What is an Exit Strategy? It is simply your plan for getting rid of what you just bought at the foreclosure auction.Smart investors have as many exit strategies as possible. Each property that comes up for sale at an auction is going to be different– different age, size, neighborhood, etc. And each property therefore has a different ideal exit strategy.
The more strategies you have at your disposal, the more versatile you are in bidding. If you get locked into one way of moving a property, you will miss lots of opportunities. You will pass on houses that could make money, just because they don’t fit your method of unloading the house.
While there are plenty of variations, the basic foreclosure exit strategies are:
- Wholesale Flipping
- Retail Flipping
- Owner Finance
- Hold and Rent
Wholesale flipping just means you buy the foreclosure property and flip it to another investor. Wholesaling is generally a fast and painless way to make quick cash, and is a great way for a beginning investor to feel out the market.
However, wholesale flipping with foreclosures is considerably riskier than wholesale flipping in other areas of the distressed real estate market. Unlike wholesaling an REO or short sale, the investor who flips a foreclosure is undertaking all the risks of the foreclosure sale process– title issues, objections, delays, etc. The foreclosure wholesaler also needs to have a considerable amount of capital, because you must pay cash at the foreclosure sale, and then make your money back when you flip to the investor.
But once you learn the ropes, foreclosure wholesaling can be a great tool– even for the experienced investor. The paycheck is a lot less– usually just a few thousand dollars. But you make a quick profit and get your money back in the game. Would you rather make $5k on a wholesale deal in 5 days or make $30k on retail flip in 60 days? By wholesaling, your capital is again available to buy the next deal and you get paid quickly.
So how do you find investors to flip your wholesale deals? Network. Talk to people at your local investors association, your competition at the auction, real estate agents, etc. Ask at your title company. Call the “I buy houses” bandit signs. Place an ad on Craigslist. Talk to as many people looking to rehab and flip as you can. As a wholesaler, these are your retail buyers.

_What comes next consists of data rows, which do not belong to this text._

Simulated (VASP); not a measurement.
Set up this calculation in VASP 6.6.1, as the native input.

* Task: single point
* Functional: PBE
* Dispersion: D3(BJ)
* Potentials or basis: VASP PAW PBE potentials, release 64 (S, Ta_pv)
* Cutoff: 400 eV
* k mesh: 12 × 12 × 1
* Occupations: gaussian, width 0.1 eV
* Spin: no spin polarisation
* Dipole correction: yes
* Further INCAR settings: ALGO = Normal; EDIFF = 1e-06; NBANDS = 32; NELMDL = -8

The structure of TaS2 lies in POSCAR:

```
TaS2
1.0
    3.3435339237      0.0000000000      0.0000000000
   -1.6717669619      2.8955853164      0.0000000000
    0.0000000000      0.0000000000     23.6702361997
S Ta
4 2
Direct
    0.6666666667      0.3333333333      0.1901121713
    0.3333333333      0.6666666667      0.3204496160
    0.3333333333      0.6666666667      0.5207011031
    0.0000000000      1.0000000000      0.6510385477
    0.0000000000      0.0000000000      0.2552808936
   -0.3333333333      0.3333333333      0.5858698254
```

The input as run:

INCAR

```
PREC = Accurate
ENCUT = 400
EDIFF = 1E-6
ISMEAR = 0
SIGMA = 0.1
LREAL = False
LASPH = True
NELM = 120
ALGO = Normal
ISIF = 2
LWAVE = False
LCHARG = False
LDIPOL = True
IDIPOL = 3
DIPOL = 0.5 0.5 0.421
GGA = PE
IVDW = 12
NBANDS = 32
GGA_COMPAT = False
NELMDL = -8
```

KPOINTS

Retail Flipping with foreclosures is what most people do. Buy the house… fix the house… sell the house. You sell to the end user… the retail buyer.
You have to make all the decisions about the rehab. You have to market and sell the house. But retail flipping is going to make you the most amount of cash (although it is not the quickest cash, nor is it going to build wealth).
In today’s market, a fair number of home buyers at the retail level are going to be cash buyers. But the majority are going to finance their purchase. FHA and USDA loans are the most popular right now. So you MUST know the FHA and USDA loan requirements if you are flipping to someone who is going to borrow money. You need to know what you can contribute at closing, what type of inspections will be done, and how to market to these buyers.
Rehabbing the retail flip is the way you add value. But how much value should you add? Almost all foreclosures need new paint and carpet. But what do you do after that? A green lawn and fresh flowers always make a great impression. A new front door or shutters can add a lot of curb appeal inexpensively.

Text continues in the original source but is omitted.